Oh.. do you perhaps mean things like:

  • Wolves that are not only not scared of humans, but attack them on sight?
  • Food with ridiculously low calorie content?
  • Exertion burning ridiculously high amounts of calories?
  • Meat animals with ridiculously low quantities of edible meat on them?
  • Sprains occurring even on level ground with no obstructions in sight?
  • Ridiculously long cooking times?
  • Ridiculously heavy water purification tablets?
  • Excessively heavy tools and other equipment?
  • Ridiculously short-lived whetstones?
  • Ridiculously short-lived firestrikers?
  • Etc, etc, etc...

All these things (including the thing you take issue with) exist because they make for more challenging, more interesting gameplay.

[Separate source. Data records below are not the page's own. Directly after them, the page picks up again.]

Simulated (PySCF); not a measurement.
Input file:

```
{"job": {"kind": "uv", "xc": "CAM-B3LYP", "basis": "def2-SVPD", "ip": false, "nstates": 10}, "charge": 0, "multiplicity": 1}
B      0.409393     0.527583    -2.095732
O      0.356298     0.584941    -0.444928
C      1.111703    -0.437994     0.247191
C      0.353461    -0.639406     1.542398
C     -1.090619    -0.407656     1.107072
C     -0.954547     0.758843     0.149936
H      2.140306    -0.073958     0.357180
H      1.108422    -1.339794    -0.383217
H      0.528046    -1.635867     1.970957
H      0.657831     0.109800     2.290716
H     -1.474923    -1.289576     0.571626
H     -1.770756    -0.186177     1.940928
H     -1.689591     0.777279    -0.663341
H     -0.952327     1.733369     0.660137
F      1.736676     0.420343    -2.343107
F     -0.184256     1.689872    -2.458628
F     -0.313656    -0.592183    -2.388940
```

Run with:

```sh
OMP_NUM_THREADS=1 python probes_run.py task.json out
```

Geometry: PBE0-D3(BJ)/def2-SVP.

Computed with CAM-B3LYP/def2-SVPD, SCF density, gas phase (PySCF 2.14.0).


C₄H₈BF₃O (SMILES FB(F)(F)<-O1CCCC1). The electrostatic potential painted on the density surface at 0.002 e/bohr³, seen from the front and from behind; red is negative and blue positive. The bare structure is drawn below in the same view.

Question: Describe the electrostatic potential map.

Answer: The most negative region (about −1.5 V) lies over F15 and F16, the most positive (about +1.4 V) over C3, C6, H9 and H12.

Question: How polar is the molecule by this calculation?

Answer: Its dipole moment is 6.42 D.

And "realism" always takes a back-seat to gameplay (and always should). Too realistic = boring.

A lot of those are things I would love to change. Bump up the amount of meat from animals and also make the calorie content realistic. I would love it if I didn't have to eat four whole rabbits for breakfast. Make is so animals are way more rare. Make wolf struggles way more rare(in addition to actually seeing them) but also far more dangerous. Add tracking to the game.

The ridiculous sprains can already be disabled, and I do disable them.

Knives could be split into durability and sharpness. Sharpness being how well they function and durability being how long until it will break. Whetstones could last way longer if this were done.

 

Anyways I think there are plenty of ways to have the game make more sense without it losing any challenge.